The pilot's interface to SVLM on the primary flight display is the Runway Approach Indicator, a suite of primary-flight-display cues that use first principles and visuals to help navigate to the runway end, and a “level of service” monitor to indicate the health of the SVLM system. Running in the background are five new monitors that validate the information and allow the synthetic scene to be used for navigation and lower minimums.
En route to Tucson International at 15,500 ft., we set up the Dassault flight-management system to fly the LPV approach to Runway 11 Left. The level-of-service monitor in the top right corner of the display has green text that lists the type of approach, the unique identifier for the approach, and a label that reads either “SVLM” or “NO SVLM.” In this case, “SVLM” was written in green text, meaning the approach was usable. An audible “No SVLM” or its accompanying text in an amber box in the level-of-service monitor means the approach must either be abandoned or flown as a normal ILS or LPV. Below the normal ILS or LPV minimums, the box turns red and pilots must fly the missed-approach procedure.
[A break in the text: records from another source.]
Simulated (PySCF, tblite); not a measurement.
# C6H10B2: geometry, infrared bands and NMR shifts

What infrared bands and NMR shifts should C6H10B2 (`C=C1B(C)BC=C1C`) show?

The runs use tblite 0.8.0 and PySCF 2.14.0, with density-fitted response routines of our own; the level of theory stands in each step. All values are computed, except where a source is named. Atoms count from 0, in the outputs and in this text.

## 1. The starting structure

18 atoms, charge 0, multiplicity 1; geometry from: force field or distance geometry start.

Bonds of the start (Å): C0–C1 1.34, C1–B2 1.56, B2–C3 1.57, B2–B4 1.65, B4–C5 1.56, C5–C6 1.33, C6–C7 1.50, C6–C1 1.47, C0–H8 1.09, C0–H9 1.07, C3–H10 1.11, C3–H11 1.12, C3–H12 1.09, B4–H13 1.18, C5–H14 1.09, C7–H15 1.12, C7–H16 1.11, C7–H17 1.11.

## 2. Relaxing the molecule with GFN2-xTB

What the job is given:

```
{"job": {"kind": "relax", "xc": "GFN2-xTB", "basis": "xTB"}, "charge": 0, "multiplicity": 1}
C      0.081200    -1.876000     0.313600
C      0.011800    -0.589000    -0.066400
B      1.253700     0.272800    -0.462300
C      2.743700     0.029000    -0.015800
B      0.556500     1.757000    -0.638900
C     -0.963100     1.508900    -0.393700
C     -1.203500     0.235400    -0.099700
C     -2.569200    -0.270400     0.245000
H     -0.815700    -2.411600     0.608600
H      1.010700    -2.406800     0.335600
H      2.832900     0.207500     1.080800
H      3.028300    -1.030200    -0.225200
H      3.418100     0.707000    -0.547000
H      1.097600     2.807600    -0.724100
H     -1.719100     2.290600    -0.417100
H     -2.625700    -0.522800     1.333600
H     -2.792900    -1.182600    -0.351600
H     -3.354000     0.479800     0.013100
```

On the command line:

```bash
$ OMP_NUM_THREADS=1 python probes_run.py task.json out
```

As Wyatt puts it, there are “five ways to make the SVLM go amber or red”—a fault in any of the five monitors. The runway-data-integrity monitor compares runway coordinates from two disparate databases to make sure the runway approach indicator box is correctly aligned to the runway; the altitude monitor compares barometric-, radio- and GPS-based altitude to protect against a bad barometric or GPS altitude; the missed-approach monitor identifies the missed-approach point by its distance from the runway rather than a barometric altitude; the approach-deviation monitor protects against crew flight technical errors, and the delta-position monitor compares the path along the ILS or LPV approach being flown with the aircraft's inertial reference system (IRS) baseline path.
The IRS reference path is key to Honeywell's approach to gaining lower minimums. With LPV and Cat. 1 approaches, the FAA allows for a 6-sec. lag between the time the ground or satellite-based approach guidance has a fault and becomes unusable to the time the aircraft must be alerted. For minimums lower than 200 ft. the FAA requires a 2-sec. notification time however, meaning LPV or Cat. 1 ILS beam data cannot be used. Honeywell solves the problem by decoupling the GPS data from the IRS after calibrating and monitoring the IRS system starting at about 4 nm from the runway end for period of 12-23 sec. After that time, the runway-approach-indicator guidance is based on the decoupled IRS output.
Although the autopilot system will continue to use the ILS or LPV data for its reference, the delta position monitor as an independent check will catch errors within the 2-sec. requirement and alert the pilot with a “NO SVLM” message.
Other elements of the display that are new or unique include a track-centered boresight, meaning the synthetic view is centered on the direction the aircraft is tracking versus the direction the nose is pointing (heading-centered). Though the EASy 2 flight deck nominally uses heading-centered synthetic vision, Honeywell has found that the track-centered method makes for a smoother presentation.
Nearing the airport, the runway approach indicator provides a very intuitive target to line up for the approach-and-sense motion, or flow, toward the runway end. It features a cyan box outlining the synthetic runway, and within 10 nm of the runway end it includes a four-light geometric precision-approach-path indicator (PAPI) at the front left-side of the box. When on the glideslope, the runway outline has the correct trapezoidal shape (see diagram, above) and PAPI shows two white lights to the left and two red lights to the right. Too high and all the lights go white; two low and all the PAPI lights are red.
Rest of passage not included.